Following on from the release of Can: Live in Stuttgart 1975 in 2021, Mute and Future Days (the new EU label created by Spoon Records) have announced the second phase of their acclaimed Can Live series. As previously mentioned, The Can Live series has taken the best of the bootlegged recordings and, overseen by founding member Irmin Schmidt and producer/engineer Rene Tinner, run them through the wringer of 21st-century technology to bring you these vital historical documents in the best quality versions possible.
Can Live in Paris 1973, is set for release on vinyl, CD and digitally on 23 February 2024 and features a performance recorded at L’Olympia in Paris on 12 May 1973, marking the first of the live series to feature Damo Suzuki on vocals. From 1970-73 the core line up of Irmin Schmidt, Jaki Liebezeit, Michael Karoli, and Holger Czukay were joined by Japanese improviser and vocalist Suzuki. They met after a chance encounter while Suzuki was busking in Munich, and several months after the Paris 1973 performance, his wanderlust would take him back on the road.
This new album witnesses the band at a particularly important stage of their career, with two of their most acclaimed albums – Tago Mago and Ege Bamyasi, the latter feeding into the Paris performance – recently released.
After it was announced that Schmidt was to receive a knighthood from the French Government for his work in art and culture in 2015, writing for Folk Radio, Helen Gregory shared her recollections of hearing Tago Mago for the first time and meeting the band in 1973 shortly before this live recording was made:
I remember buying the band’s 1971 album Tago Mago pretty much ‘on spec’ after reading the (admittedly hyperbolic) sleeve notes, which name-checked other bands I liked at the time, but it took only seconds from dropping the stylus onto side one, track one, to realise that the music was like nothing else I’d ever heard. Even now, over forty years later, it’s impossible for me to pick out just one favourite track from that album – but I still remember two distinct ‘click’ moments from that first listen. The first is Michael’s lead guitar break at around 5m 45s into side two’s ‘Halleluwah’; the second is in the middle of ‘Bring Me Coffee Or Tea’, the closing track of the album: the combination of Michael’s acoustic guitar and the plaintive murmur of Damo Suzuki nearly reduced me to tears. I can’t really argue with Julian Cope’s description of Tago Mago in his 1995 book Krautrocksampler, that it “sounds only like itself, like no-one before or after”.
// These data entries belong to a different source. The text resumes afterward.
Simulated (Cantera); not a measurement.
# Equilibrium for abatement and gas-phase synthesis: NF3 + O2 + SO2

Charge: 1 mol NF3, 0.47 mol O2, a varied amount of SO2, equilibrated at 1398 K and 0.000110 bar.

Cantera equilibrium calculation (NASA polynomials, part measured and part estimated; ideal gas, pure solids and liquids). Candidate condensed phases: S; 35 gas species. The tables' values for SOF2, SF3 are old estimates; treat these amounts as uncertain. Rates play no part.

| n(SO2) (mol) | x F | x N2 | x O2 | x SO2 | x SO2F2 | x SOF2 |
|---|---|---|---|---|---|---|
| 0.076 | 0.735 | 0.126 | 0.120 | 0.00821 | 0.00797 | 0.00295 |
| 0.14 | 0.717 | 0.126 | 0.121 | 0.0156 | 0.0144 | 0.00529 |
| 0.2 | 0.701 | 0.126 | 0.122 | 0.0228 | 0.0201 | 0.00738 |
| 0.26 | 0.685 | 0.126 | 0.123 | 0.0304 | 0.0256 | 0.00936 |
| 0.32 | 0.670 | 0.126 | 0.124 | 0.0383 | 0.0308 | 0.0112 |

From there, I began to delve further into Can’s back catalogue and bought all their official releases from then on, always finding something inspiring and uplifting on each of them, invariably something played by Michael. I was fortunate enough not only to see the band play at the (long since demolished) Liverpool Stadium in March 1973, but also to actually meet them all backstage before they played. Suffice to say, the evening is etched into my memory as one of the best in my life.
Over the years, time and distance hasn’t dulled my love of Can’s music and the coming of the internet has, from time to time, enabled me to add various unofficial recordings to my collection – and my sense of anticipation and pleasure at hearing Michael play has never dulled, be it on a not-great quality live recording made by another fan, or a leaked outtake from a recording session, or an official recording by another artist on which Michael guested. It also has to be said that Can’s output was prolific; they seemed to tour endlessly, with the time between tours spent jamming for hours on end in their own Inner Space studios in Köln.
I can think of only three albums that I’ve loved unconditionally (uncritically?) from the moment I heard them and Tago Mago was the first – the others being John Martyn’s Solid Air and Lee ‘Scratch’ Perry and The Upsetters’ Super Ape. Each of the three profoundly affected my own approach to making music, each in its own way – although, with the benefit of hindsight, it’s perhaps the importance of the spaces in music that has struck me most and stayed with me longest. Julian Cope again: “Writers often celebrate the musician with sense enough to leave space in music, but Michael Karoli was one of the very few real masters”. And with that in mind, it’s time for me to leave some space in this vaguely elegaic, very personal, retrospective piece and go and listen to the music of one of the greats: Michael Karoli.
Founded in the late ‘60s and disbanded just over a decade later, Can’s unprecedented and bold marriage of hypnotic grooves and avant-garde instrumental textures has made them one of the most important and innovative bands of all time,and these albums reveal a totally different perspective to the group. You may hear familiar themes, riffs and motifs popping up and rippling through these jams,but they are often fleetingly recognised faces in a swirling crowd. At other points, you will hear music that didn’t make it onto the official album canon. In these recordings Can go to even more extreme ranges than with their studio work: from mellow, ambient drift-rock to the white-dwarf sonic-meltdown moments they used to nickname ‘Godzillas’. And even as they adapt and chase the rhythm from minute to minute, you can hear the extraordinary musical telepathy its members shared.
The new release follows Can Live in Brighton 1975 [“Pure dynamite… keep them coming” – MOJO]; Can Live in Stuttgart 1975, [Uncut’s Reissue of the Year, #2 in MOJO’s Reissues of the Year, #7 in The Wire’s Archive Reissues of the Year plus more], and Can Live in Cuxhaven 1976, which again featured heavily in the Reissues of the Year.
Can Live in Paris 1973 is released on double vinyl, 2 x CD and digitally via Mute / Spoon Records on 23 February 2024.
Pre-order the album: https://mute.ffm.to/can-lip73
CAN LIVE IN PARIS 1973 (CAT # FDSPOON66)
Paris 73 Eins (36:27)
Paris 73 Zwei (09:20)
Paris 73 Drei (16:35)
Paris 73 Vier (15:09)
Paris 73 Fünf (13:46)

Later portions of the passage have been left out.